MTA statement on challenge to title, description of MCAS graduation requirement initiative

MTA statement on challenge to title, description of MCAS graduation requirement initiative


Massachusetts Teachers Association President Max Page and Vice President Deb McCarthy, along with 64 other registered voters, today filed a brief in the state’s Supreme Judicial Court regarding a challenge to the Attorney General’s title and one-sentence description of the ballot question regarding high school graduation requirements. The MTA released the following statement after filing the brief:

The Massachusetts Teachers Association and coalition partners are seeking to replace the standardized, tenth-grade MCAS exam with certification by school districts that a student has mastered academic work aligned with state curriculum standards as the state’s requirement for high school graduation.

We are asking the court to change the title and wording of the ballot question so voters are clear that all students will be educated in accordance to state academic standards and that all students receiving a high school diploma have mastered a core group of skills and competencies aligned with those standards.

We are asking to replace the state’s high school graduation requirement with a more accurate measure of student competency, not to eliminate the competency requirement.

This ballot question will require school districts, for the first time, to determine that a particular student has demonstrated mastery of a common set of skills, competencies and knowledge by satisfactorily completing coursework that has been certified by the student’s district as showing mastery of the skills, competencies and knowledge contained in the state academic standards and curriculum frameworks. 

The Attorney General and Secretary of State’s proposed title and description of the effect of the ballot question fail to capture the scope of the initiative.

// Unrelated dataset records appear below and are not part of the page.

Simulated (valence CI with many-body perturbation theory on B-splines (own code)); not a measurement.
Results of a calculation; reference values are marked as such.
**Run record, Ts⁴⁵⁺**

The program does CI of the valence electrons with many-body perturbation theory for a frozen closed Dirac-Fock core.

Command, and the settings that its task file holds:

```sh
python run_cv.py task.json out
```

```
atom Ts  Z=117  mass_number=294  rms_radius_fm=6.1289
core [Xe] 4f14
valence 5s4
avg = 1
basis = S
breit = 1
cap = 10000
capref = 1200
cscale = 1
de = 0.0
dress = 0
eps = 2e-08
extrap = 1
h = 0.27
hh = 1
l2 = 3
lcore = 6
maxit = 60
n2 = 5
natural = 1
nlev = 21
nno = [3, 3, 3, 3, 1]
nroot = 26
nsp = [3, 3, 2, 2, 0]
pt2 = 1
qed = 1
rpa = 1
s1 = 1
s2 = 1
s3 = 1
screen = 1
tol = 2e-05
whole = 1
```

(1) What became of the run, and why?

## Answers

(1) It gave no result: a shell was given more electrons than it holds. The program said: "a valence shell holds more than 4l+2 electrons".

The members of the MTA were leaders in the establishment of rigorous, statewide academic standards. A standardized test is a poor tool for capturing the breadth and depth of student knowledge. Most other states with high-performing public schools have abandoned the use of standardized tests as graduation requirements. These high-stakes tests in Massachusetts each year prevent approximately 700 students who have otherwise met all other local graduation requirements from receiving a high school diploma.

We are asking the court to change the title and wording of the ballot question so voters are clear that all students will be educated in accordance to state academic standards and that all students receiving a high school diploma have mastered a core group of skills and competencies aligned with those standards.